BTW, @ErikMH, the one thing I didn’t try to implement here was navigation through open windows, or tabs, or collections. Part of my rationale was that I couldn’t think of other apps that did this, and part of it was that it seemed like something best left to macOS itself.

@hbowie et al., I’m very sorry if it appears that I’ve ghosted you — that had totally not been my intention at all.

tl;dr: Notenik is absolutely the bee’s knees and I love it to pieces, but it’s not the best fit, practically, for my use.

Herb, I really do admire both Notenik and also your enthusiastic support and steady progress with it. As I wrote some months ago, my own background is not dissimilar to yours — and I was a user of Filemaker way back when it was a Nashoba Systems creation; they were almost neighbors when I lived in Concord up into the early ’80s.

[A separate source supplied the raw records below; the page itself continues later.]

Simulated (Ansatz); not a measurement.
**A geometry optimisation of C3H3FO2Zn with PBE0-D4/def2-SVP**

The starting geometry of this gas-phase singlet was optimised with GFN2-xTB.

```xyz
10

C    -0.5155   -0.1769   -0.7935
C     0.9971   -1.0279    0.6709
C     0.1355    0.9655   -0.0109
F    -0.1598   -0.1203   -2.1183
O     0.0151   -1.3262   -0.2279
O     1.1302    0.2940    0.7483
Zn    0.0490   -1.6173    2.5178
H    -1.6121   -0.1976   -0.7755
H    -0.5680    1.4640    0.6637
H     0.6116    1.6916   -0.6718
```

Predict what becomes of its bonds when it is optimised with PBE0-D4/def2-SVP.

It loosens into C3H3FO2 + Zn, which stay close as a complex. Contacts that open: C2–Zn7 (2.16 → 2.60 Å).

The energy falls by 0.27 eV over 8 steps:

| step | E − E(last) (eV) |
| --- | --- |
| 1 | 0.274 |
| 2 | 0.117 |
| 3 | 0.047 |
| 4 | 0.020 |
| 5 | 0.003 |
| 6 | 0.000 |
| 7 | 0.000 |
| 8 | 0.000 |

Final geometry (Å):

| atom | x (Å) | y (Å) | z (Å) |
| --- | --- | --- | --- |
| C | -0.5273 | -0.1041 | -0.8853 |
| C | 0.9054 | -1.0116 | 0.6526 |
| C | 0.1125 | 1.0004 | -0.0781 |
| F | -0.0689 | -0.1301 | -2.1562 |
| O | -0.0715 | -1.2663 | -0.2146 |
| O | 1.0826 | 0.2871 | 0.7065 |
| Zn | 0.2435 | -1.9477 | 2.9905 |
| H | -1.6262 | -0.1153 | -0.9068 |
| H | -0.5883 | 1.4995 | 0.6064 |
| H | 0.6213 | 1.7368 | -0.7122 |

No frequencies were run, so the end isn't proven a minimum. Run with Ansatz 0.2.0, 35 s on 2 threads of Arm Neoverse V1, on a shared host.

But though I love Notenik and want to use it, I really need a comprehensive solution where iOS and iPadOS are full citizens, and wherein I can keep (and find!) not only hundreds of markdown files, but also PDFs and webarchives, too.

My final (I think) choice is Keep It, which I don’t like nearly as well in a vacuum, but which really ticks all of those boxes. The other top contender was Alfons Schmidt’s Notebooks. I also looked at multitudinous other possibilities such as Agenda, Taio, Noteplan, and Anytype, and even Evernote, Obsidian, and more.

Notenik is absolutely the app that I feel most “at home” in — especially with your revised navigating! — but I couldn’t figure out a practical way even to have it be a “metadata database” which would contain links to the PDFs and webarchives that are just as much a part of my deep knowledge base as markdown files are. I seriously considered several hacky methods — the best of which involved adding Hookmark to the mix — but at the end of the day an integrated solution that included the necessary syncing of PDFs and webarchives between (at least) my Mac and my iPad was what was really needed.

I think I’ve put off communication here mostly due to my own disappointment that Notenik was not my final choice. I’m not embarassed by that, but I’m sad — and I feel in a way that I’ve let you and your small but enthusiastic community here down.

I absolutely wish you and Notenik and the community of Notenik users the best, and I hope it’ll be OK if I continue lurking here on and off to see what you’re up to. If I have a niche requirement at any point that doesn’t require a more monolithic solution like Keep It, I will jump at the chance to use Notenik!

Best wishes,

— Erik

Absolutely understood! I think that’s probably the best approach.

@ErikMH Thanks for your note. I appreciate your participation in the forum and you contributions to the continued growth of Notenik. Like you, I’m a little sad: I feel like I’ve gotten to know you a bit, and will feel your absence in this little online community. However I absolutely respect your decision: Notenik is certainly not for everyone, and the lack of an iOS app is Notenik’s biggest barrier to adoption. I may finally do something about that someday, although it’s equally likely that I may never make it across that particular Rubicon. But best wishes for your future note-taking endeavors, and thanks again for your contributions.